Character Sets |
The character set chset matches a set of characters over a finite range bounded by the limits of its template parameter CharT. This class is an optimization of a parser that acts on a set of single characters. The template class is parameterized by the character type CharT and can work efficiently with 8, 16 and 32 and even 64 bit characters.

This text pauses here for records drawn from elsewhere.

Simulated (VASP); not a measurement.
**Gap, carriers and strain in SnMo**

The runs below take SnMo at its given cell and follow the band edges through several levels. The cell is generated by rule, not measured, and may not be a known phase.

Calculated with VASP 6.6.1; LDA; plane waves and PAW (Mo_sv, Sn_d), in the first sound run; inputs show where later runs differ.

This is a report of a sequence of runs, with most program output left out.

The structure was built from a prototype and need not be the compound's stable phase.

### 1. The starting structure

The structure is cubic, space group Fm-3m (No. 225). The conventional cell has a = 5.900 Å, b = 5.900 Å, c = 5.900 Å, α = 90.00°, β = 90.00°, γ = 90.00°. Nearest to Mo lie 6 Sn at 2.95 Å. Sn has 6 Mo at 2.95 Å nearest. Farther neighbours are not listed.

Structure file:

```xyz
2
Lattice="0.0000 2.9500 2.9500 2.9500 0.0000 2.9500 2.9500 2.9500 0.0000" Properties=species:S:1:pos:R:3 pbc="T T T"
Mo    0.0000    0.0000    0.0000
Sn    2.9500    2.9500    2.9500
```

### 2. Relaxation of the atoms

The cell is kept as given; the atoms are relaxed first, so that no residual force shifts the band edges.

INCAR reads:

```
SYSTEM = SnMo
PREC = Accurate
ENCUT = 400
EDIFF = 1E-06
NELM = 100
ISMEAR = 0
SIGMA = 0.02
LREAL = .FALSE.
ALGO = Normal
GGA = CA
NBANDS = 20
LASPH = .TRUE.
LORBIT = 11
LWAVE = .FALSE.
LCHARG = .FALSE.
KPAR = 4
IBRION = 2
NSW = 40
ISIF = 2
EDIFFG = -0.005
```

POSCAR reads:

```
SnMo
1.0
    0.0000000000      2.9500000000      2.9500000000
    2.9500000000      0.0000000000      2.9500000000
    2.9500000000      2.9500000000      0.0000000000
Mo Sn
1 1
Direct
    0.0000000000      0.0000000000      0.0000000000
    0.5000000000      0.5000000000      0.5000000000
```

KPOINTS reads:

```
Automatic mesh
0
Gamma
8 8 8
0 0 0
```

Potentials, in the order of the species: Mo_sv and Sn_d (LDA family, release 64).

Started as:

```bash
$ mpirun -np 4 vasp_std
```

template <typename CharT = char> class chset;
The chset is constructed from literals (e.g. 'x'), ch_p or chlit<>, range_p or range<>, anychar_p and nothing_p (see primitives) or copy-constructed from another chset. The chset class uses a copy-on-write scheme that enables instances to be passed along easily by value.
Sparse
bit vectors In order to accomodate 16/32 and 64 bit characters, the chset class statically switches from a std::bitset implementation when the character type is not greater than 8 bits, to a sparse bit/boolean set which uses a sorted vector of disjoint ranges (range_run). The set is constructed from ranges such that adjacent or overlapping ranges are coalesced. range_runs are very space-economical in situations where there are lots of ranges and a few individual disjoint values. Searching is O(log n) where n is the number of ranges. |
Examples:
chset<> s1('x'); chset<> s2(anychar_p - s1);
Optionally, character sets may also be constructed using a definition string following a syntax that resembles posix style regular expression character sets, except that double quotes delimit the set elements instead of square brackets and there is no special negation ^ character.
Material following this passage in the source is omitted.